Wednesday, October 16, 2013
TBE Bar/Bat Mitzvah Commentary: Matthew Greenbaum on Lech Lecha
Everyone knows that I am a big Yankees fan, and I can tell you that the Rabbi is an even bigger Red Sox fan. I am kind of relieved that the Yankees didn’t do as well as the Red Sox this year because I was nervous that the Rabbi would give me a hard time.
Let me start by quoting Jackie Robinson, one of the greatest baseball players, who also happened to have lived here in Stamford, "Life is not a spectator sport. If you're going to spend your whole life in the grandstand just watching what goes on, in my opinion you're wasting your life."
So what does this quote have to do with todays torah portion?
The portion starts with G-d telling Abraham to, “Lech Lecha,” “go forth from your native land to a land that I will show you.”
According to a Midrash, Abraham lived among idol worshipers, and in fact his dad owned an idol shop. Abraham thought it was weird that people were worshiping objects made by human hands. He had a different view and started to ask questions. The more he asked, the more he was convinced that idols couldn't be gods. He wondered: How could it be possible that all the beautiful things in the world could have come from an idol, which was made recently in his father's shop? As a result he was labeled a troublemaker and eventually put in prison for his ideas.
If Abraham was not willing to actively stand up for his belief in one g-d, he would have lived out his life in the city of Ur and his beliefs would have died with him. He would not have become the leader of the Jewish people, and I probably wouldn’t be giving this speech.
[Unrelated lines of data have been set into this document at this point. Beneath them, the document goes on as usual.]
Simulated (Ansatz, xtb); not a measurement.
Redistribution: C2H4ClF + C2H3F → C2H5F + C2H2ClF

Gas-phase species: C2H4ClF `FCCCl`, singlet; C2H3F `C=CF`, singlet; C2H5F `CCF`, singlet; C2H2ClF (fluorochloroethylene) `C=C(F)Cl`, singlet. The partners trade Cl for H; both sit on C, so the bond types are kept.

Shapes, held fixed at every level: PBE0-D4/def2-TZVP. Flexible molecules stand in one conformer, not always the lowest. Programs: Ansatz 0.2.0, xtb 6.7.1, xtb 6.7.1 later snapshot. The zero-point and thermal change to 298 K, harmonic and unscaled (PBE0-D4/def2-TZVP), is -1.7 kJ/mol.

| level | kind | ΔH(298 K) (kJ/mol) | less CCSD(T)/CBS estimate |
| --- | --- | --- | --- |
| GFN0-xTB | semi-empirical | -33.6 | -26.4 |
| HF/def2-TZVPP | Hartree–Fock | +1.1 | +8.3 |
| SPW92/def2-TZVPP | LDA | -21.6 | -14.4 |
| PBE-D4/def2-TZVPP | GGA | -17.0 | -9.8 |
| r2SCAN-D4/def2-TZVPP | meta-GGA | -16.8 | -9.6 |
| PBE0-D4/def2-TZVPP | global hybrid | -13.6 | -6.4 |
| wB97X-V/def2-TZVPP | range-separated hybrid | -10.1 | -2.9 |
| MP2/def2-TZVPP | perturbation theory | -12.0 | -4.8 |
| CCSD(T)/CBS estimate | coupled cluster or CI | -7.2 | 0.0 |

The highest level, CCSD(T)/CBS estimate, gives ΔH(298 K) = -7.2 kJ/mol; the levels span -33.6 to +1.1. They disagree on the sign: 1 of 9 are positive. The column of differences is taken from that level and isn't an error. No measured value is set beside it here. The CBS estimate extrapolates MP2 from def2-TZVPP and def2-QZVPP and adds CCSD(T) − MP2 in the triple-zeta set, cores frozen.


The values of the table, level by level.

The name Lech Lecha, means “go for yourself.” I think this means that unless you are willing to leave your comfort zone and try new things you will not be able to grow and reach your full potential.
For me, I would rather be in the field playing, and risking making a mistake and the possibility of letting my team down, than taking the safer route of sitting on the bench or even worse not playing at all.
One of the reasons why God chose Abraham to be the leader of the Jewish people was because of his ability to resist the peer pressure to start worshiping idols. But his followers were not as strong as him, so Abraham needed to take them away to a place where there wouldn’t be as many bad influences. G-d chose Abraham to be the father of a great nation because of his action on behalf his beliefs.
The question then becomes, why didn't God have him stay and fight for his beliefs and try to get the people to change their ways?
I think this quote from Rashi sums it up.
Oy l’rasha, oy lish’chay’noh,” Woe to the wicked one, and woe to his neighbor.”
In other words, people who live among bad people will also become bad.
God was trying to teach a lesson. When you are faced with a situation where people are unwilling to change, there isn’t anything that a person can do and sometimes it is better to walk away. Abraham was in this situation and he left.
You need to go away from bad influences.
I can relate this in so many ways. For example, if I am surrounded with people that are not trying their hardest, I may be tempted to slack off. Fortunately that NEVER happens to me!
One of the things I like best (besides sports) is to travel. I always want to leave and go somewhere. One of the reasons why I like to travel is because of the many experiences and events that occur. I’ve learned through my trips that every journey to a place far away is also a trip that helps me to learn more about who I am and where I come from.
That’s why I am really looking forward to going on the class trip to Israel, which will be my biggest adventure yet.
Now lets come back to the topic of leaving your comfort zone. Over the summer my family hosted two Druze boys who came to the U.S. with the IDF widows and orphans organization. Druses are non Muslim Arabs that live in and support Israel. They were thirteen years old like me. I really respected the fact that they left the comfort of home to come to a place where they barely spoke the language.
So here is some advice, next time you have the choice between siting in the grandstands and playing in the field, chose to go to the field.
For my Mitzvah project, I will be volunteering at the friendship circle this year. The annual kick off event, Friendship Day, will take place tomorrow morning at Chabad, please join me there. For those of you who don’t know, the friendship circle pair’s teens and children with special needs.